Selma, where’s your stake in the river?

Published 11:49pm Friday, September 21, 2012

For more than a week now, I have been covering the U.S. Army Corps of Engineers decision to close the locks on the Alabama River to recreational traffic. The Corps’ initiative plan goes into affect on Oct.7 and states that the locks on the Alabama River will be open only to commercial traffic, by appointment only.

While covering this story’s development, and finding out how it will affect Selma and its residents, I spoke with many different types of sources; Selma city officials, stakeholders, Alabama senators and members of Congress, as well as the Corps of Engineers.

Candace Johnson, director of the city of Selma’s tourism department, said she is unsure of how this change will affect Selma’s tourism, but emphasized the city’s huge stake in the river.

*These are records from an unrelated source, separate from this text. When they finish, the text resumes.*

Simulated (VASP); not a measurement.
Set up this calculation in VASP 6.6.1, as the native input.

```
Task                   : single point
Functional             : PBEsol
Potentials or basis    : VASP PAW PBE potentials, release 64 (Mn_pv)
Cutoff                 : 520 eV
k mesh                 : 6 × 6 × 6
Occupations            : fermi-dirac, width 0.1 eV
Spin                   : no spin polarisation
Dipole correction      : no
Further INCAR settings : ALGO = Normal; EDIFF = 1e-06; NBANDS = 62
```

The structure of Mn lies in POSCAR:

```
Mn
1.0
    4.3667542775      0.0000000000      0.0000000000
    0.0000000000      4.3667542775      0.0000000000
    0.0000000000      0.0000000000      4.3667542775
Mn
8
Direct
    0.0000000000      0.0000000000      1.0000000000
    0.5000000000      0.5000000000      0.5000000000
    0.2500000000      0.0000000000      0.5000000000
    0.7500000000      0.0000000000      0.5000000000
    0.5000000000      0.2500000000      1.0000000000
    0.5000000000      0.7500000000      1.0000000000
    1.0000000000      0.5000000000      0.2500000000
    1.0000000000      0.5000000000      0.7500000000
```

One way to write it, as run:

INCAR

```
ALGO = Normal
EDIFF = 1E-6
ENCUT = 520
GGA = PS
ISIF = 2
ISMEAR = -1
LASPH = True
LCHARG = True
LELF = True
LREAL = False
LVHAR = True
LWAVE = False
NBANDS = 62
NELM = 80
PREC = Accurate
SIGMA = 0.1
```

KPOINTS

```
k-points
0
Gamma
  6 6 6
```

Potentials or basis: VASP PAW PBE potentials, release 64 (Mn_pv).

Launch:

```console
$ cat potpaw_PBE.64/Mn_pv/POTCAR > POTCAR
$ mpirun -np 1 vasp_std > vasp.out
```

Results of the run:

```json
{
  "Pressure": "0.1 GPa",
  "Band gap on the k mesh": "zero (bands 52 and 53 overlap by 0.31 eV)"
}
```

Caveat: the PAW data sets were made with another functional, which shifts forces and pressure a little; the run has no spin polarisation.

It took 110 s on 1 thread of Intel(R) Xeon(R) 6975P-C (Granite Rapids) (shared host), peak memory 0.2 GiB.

“We certainly do not want any setbacks.” Johnson said. “The river offers a great economic impact for tourism that we need to tap into, and not be taking steps back.”

For many, the Corps’ plan seems to be a huge step back and I’ve been hearing them vent their concerns and complaints over the locks all week.

Wednesday night however, stakeholders were finally granted the audience they had been desperately vying for since they were made aware of the changes that will take place on their river.

Stakeholders had the opportunity to voice their opinions directly to the Corps Wednesday in Monroeville. The meeting was open to the public, and heading into it I was not sure what to expect.

The online petition started by Jim Felder of the Alabama Scenic River Trail, to push back against closing Alabama River locks to recreational traffic has more than 1,200 supporters. This issue is obviously important to both residents and communities along the river, and this meeting with the Corps could have had hundreds of residents present to express their concerns.

The meeting in Monroeville was their one opportunity to speak directly to the Corps, their one chance to influence the Corps’ thinking and make a difference for themselves and these river communities. It was the time to speak up.

The meeting that served as a listening session for the Corps, was the time for issues to be raised that the Corps will take into consideration when they re-draft their final initiative plan for the river.

Think of what an impact it would have made if those hundreds who felt strongly enough to sign the petition, actually came out and did something about it. What kind of message would that have sent to the Corps? That would be a message in itself that they could not ignore.

Instead, there were 50 stakeholders in attendance. A number, who meeting organizer Jerry Sailors, president of the Coosa-Alabama River Improvement Association, said he was pleased with.

He may have been pleased, but as I made my way through the crowd, hearing stories from the stakeholders, I introduced myself as, “Katie Wood from The Selma Times-Journal.” The initial reaction I got from them was, “Where are the people from Selma?”

I asked myself the same question.

After the meeting it was obvious that change is going to happen one way or another, and that change will affect residents in Selma who travel recreationally through the locks.

This was your chance to speak up. So let me ask you again, where were you Selma?